Postscript 8 January 2016: the Advocate General of the WTO referred to the WTO case, in a challenge to the EU’s ban on menthol cigarettes, suggesting the EU wouldbe in WTO trouble had it not banned their sale.
The WTO Appellate Body’s Report in ‘Clove cigarettes’ was issued on 4 April. It is a dream ‘Trade and public health’ case and therefore generally a superb ‘trade and regulatory autonomy’ case. Under appeal were a number of the findings of the Panel in first instance. The WTO summarises the dispute as follows:
‘(the case) concerns Section 907(a)(1)(A) of the Federal Food, Drug and Cosmetic Act (“FFDCA”), which was added to the FFDCA by Section 101(b) of the Family Smoking Prevention and Tobacco Control Act. This measure bans the production and sale of clove cigarettes, as well as most other flavoured cigarettes, in the United States. However, the measure excludes menthol-flavoured cigarettes from the ban. Indonesia is the world’s main producer of clove cigarettes, and the vast majority of clove cigarettes consumed in the United States prior to the ban were imported from Indonesia.’

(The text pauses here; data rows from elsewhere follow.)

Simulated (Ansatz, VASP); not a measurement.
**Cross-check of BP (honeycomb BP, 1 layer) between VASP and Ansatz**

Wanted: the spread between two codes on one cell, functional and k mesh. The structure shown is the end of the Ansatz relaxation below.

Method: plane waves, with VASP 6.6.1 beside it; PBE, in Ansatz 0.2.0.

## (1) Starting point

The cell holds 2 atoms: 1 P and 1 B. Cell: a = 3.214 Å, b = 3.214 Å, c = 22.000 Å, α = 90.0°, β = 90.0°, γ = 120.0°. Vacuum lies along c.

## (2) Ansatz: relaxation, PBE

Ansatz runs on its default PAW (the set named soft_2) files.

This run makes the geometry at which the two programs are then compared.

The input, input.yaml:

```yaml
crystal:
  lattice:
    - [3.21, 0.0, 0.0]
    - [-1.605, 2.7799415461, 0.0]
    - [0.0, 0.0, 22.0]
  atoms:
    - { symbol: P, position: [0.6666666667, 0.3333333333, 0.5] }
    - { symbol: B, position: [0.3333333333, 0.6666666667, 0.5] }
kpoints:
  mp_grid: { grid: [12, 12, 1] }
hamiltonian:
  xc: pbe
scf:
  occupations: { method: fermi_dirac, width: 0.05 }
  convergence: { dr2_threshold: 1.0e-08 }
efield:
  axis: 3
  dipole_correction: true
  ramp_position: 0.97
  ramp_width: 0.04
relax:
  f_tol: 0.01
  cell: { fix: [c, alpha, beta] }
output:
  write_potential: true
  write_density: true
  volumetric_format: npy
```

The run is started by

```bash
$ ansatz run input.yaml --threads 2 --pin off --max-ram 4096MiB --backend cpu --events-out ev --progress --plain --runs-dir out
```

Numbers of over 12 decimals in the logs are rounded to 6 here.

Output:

Discrimination, necessity, the link between the Agreement on Technical Barriers to Trade (TBT – new under the WTO) and the General Agreement on Tariffs and Trade (applied since 1947 and with a richer case-law history), the possibility of employing regulatory objectives to decide upon ‘likeness’ between products: these and other issues are all dealt with by both Panel and AB. Per usual and not surprisingly (the same holds for many courts, nationally and internationally), the jury is out on many of the topics addressed. This leaves uncertainty of a similar ilk as after the Brasil Tyres case, the consequences of which I have analysed for JEL here.